June 16, 2010

South of Kurdistan: how we can eradicate poverty? - By Mufid Abdulla

The latest report on poverty in Kurdistan and Iraq makes for interesting reading. According to this report, 16% of the population of the whole of Iraq is living below the poverty line and 13% of the population of the Kurdistan Regional Government (KRG). In some places, such as oil rich Kirkuk, around 55% of adults have  registered to get welfare benefits from the government. We need to take this situation seriously. What is the KRG doing to resolve this epidemic?
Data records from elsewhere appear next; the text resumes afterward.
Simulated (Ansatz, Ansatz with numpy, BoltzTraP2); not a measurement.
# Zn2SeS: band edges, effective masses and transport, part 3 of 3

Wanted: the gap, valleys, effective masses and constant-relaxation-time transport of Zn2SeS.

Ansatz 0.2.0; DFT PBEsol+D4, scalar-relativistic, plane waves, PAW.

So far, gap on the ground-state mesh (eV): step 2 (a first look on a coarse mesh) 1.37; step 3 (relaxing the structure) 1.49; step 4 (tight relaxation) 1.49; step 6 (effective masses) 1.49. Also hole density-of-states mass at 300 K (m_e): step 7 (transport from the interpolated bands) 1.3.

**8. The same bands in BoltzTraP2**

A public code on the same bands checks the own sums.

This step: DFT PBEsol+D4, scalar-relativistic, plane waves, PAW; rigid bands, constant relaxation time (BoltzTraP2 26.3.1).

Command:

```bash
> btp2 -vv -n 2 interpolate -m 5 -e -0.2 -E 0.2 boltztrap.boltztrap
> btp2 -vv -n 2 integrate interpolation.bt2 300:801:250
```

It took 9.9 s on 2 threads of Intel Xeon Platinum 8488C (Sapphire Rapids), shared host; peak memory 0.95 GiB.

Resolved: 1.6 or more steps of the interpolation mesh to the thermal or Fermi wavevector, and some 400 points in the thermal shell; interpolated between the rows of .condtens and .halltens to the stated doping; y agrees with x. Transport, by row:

If asked to define ‘poverty’, the vast majority of people would refer to the experience of falling below the poverty line or below a certain absolute standard of living. The World Bank, for example, uses reference points set at $1.25 and $2 per day (2005 Purchasing Power Parity terms). Using improved price data from the most recent (2005) round of the International Comparison Program, new poverty estimates released in August 2008 showed that about 1.4 billion people (one in four) in the developing world were living on less than $1.25 a day in 2005, down from 1.9 billion (one in two) in 1981. The new international poverty line of $1.25 a day at 2005 prices is the mean of the national poverty lines for the 10-20 poorest countries of the world.

According to the World Bank: “Poverty is hunger. Poverty is lack of shelter. Poverty is being sick and not being able to see a doctor .Poverty is not having access to school and not knowing how to read. Poverty is not having a job and also a fear for the future”.

Poverty can have a different meaning in Kurdistan compared to other places such as the UK, Poland and China. Poverty in China means you have to sleep rough without food but in UK you can be classed as poor although you are able to watch plasma TV and meet your basic food requirements.

Poverty in Kurdistan means no clean water, no electricity, no job, no future, no health cover, no house and having to go to the countryside to find shelter. In the south of Kurdistan the main cause of poverty is corruption and not a lack of resources. Corruption means the misuse of power and certain people considering themselves to be above the law.

We have more than 25 oil companies working in Arbil, the capital of the KRG, where they are exploring and investing in new oil wells. We have 125 members of the Kurdistan Parliament  who get annual salaries of around $70,000 plus party political allowances of $30,000. to each KDP and PUK . The KRG pays strikingly high salaries to its civil servants, many of whom are selected because of their loyalty to one or other of the two ruling parties. But this is the people’s money! Each new cabinet makes promises to address these issues but nothing gets done. And, as government ministers admitted in the local elections, the Kurdistan budget is in deficit’ Infant schools are in a disastrous state. They so overcrowded, due to the lack of new building, that children can only get 3.5 hours of education per day. Yet education should be the main responsibility of the modern state.

With reference to corruption, I must praise the stand of the 25 opposition members of parliament, belonging to the Gorran movement, who recently refused to accept payments of $40,000  to buy themselves new cars at the expense of the poor people of Kurdistan. They refused on the basis that:  (a) there are people in Kurdistan who cannot afford to eat and so why should MPs, as representatives of the people, have such expensive vehicles; and  (b) they informed local reporters that their salaries were high enough for them to be able to afford to buy their own new vehicles. As the result $1 million of public money will be saved. Will this money be put into the correct channels of expenditure? I doubt it. We have 125 MPs but in fact we need only half of that number. The state sponsors all the political parties and events but this should not be its duty. Instead the state should focus on its responsibility for providing education and a welfare system.

Kurdistan could become the most glittering success story in the history of newly established states. Latest economic research shows that the path to economic growth can be achieved by all nations by using different economic tools and theories. Kurdistan will become a successful country when it provides the best possible education system for the new generation. The main root cause of poverty is the lack of education provision.